Why engineered features improve analysis in Data Analysis Python - Performance Analysis
We want to see how adding engineered features affects the time it takes to analyze data.
How does the work grow when we add more features to our data?
Analyze the time complexity of the following code snippet.
import pandas as pd
def add_features(df):
df['feature_sum'] = df['A'] + df['B']
df['feature_ratio'] = df['A'] / (df['B'] + 1)
return df
# Example usage:
# df = pd.DataFrame({'A': range(n), 'B': range(n)})
# df = add_features(df)
This code adds two new features by combining existing columns in the data.
- Primary operation: Adding and dividing values for each row in the data.
- How many times: Once for every row in the dataset.

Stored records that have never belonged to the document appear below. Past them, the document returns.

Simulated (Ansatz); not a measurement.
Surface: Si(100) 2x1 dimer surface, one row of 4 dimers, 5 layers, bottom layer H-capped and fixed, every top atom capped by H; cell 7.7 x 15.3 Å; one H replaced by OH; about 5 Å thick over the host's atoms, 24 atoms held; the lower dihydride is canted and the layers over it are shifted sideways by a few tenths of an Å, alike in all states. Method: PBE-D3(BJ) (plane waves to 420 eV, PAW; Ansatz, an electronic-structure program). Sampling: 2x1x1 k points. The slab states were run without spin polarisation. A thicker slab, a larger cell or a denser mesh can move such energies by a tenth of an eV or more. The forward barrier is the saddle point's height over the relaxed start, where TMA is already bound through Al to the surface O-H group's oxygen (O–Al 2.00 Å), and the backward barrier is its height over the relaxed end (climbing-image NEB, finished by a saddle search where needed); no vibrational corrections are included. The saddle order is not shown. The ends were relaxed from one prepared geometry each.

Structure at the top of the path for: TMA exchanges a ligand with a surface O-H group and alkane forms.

As the number of rows grows, the work grows in a similar way.
| Input Size (n) | Approx. Operations |
|---|---|
| 10 | About 20 operations (2 per row) |
| 100 | About 200 operations |
| 1000 | About 2000 operations |
Pattern observation: The work grows directly with the number of rows, doubling rows doubles work.
Time Complexity: O(n)
This means the time to add features grows in a straight line with the number of rows.
[X] Wrong: "Adding more features always makes analysis much slower in a complex way."
[OK] Correct: Adding simple features usually means doing a fixed number of operations per row, so time grows steadily, not wildly.
Understanding how feature creation affects time helps you explain your data preparation steps clearly and confidently.
"What if we added features that compare every row to every other row? How would the time complexity change?"